Introduction to Upstage's Groundedness Check API

Upstage offers a powerful Groundedness Check API designed to verify if AI-generated responses are firmly based on reliable source material. By sending context–answer pairs to the Upstage endpoint, developers can instantly determine whether the context supports the answer and receive a confidence score for the grounding.

Setting Up the Environment

To get started, you need to install the necessary packages and configure your API key:

!pip install -qU langchain-core langchain-upstage
 
import os
import json
from typing import List, Dict, Any
from langchain_upstage import UpstageGroundednessCheck
 
os.environ["UPSTAGE_API_KEY"] = "Use Your API Key Here"

This setup installs the LangChain core and Upstage integration, imports essential Python modules, and sets the API key to authenticate requests.
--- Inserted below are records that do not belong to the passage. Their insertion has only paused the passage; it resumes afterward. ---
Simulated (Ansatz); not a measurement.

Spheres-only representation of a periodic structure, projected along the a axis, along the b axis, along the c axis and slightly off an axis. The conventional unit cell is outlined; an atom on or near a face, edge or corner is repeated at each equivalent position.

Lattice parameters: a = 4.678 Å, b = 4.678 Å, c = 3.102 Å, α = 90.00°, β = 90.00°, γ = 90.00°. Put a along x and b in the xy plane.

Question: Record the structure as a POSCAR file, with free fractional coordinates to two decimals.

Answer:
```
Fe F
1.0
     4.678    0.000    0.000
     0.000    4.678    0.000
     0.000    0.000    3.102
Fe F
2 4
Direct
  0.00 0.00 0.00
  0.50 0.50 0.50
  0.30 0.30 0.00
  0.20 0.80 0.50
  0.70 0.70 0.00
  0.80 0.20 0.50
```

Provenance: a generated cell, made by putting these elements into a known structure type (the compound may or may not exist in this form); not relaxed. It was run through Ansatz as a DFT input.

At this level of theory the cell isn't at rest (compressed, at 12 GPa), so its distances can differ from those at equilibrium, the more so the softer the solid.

Creating an Advanced Groundedness Checker

The AdvancedGroundednessChecker class wraps the Upstage API, providing methods for single and batch checks, extracting confidence levels, and analyzing results:

class AdvancedGroundednessChecker:
    """Advanced wrapper for Upstage Groundedness Check with batch processing and analysis"""
   
    def __init__(self):
        self.checker = UpstageGroundednessCheck()
        self.results = []
   
    def check_single(self, context: str, answer: str) -> Dict[str, Any]:
        """Check groundedness for a single context-answer pair"""
        request = {"context": context, "answer": answer}
        response = self.checker.invoke(request)
       
        result = {
            "context": context,
            "answer": answer,
            "grounded": response,
            "confidence": self._extract_confidence(response)
        }
        self.results.append(result)
        return result
   
    def batch_check(self, test_cases: List[Dict[str, str]]) -> List[Dict[str, Any]]:
        """Process multiple test cases"""
        batch_results = []
        for case in test_cases:
            result = self.check_single(case["context"], case["answer"])
            batch_results.append(result)
        return batch_results
   
    def _extract_confidence(self, response) -> str:
        """Extract confidence level from response"""
        if hasattr(response, 'lower'):
            if 'grounded' in response.lower():
                return 'high'
            elif 'not grounded' in response.lower():
                return 'low'
        return 'medium'
   
    def analyze_results(self) -> Dict[str, Any]:
        """Analyze batch results"""
        total = len(self.results)
        grounded = sum(1 for r in self.results if 'grounded' in str(r['grounded']).lower())
       
        return {
            "total_checks": total,
            "grounded_count": grounded,
            "not_grounded_count": total - grounded,
            "accuracy_rate": grounded / total if total > 0 else 0
        }
 
checker = AdvancedGroundednessChecker()

This class simplifies running checks on single or multiple pairs and helps interpret results with confidence scores and accuracy metrics.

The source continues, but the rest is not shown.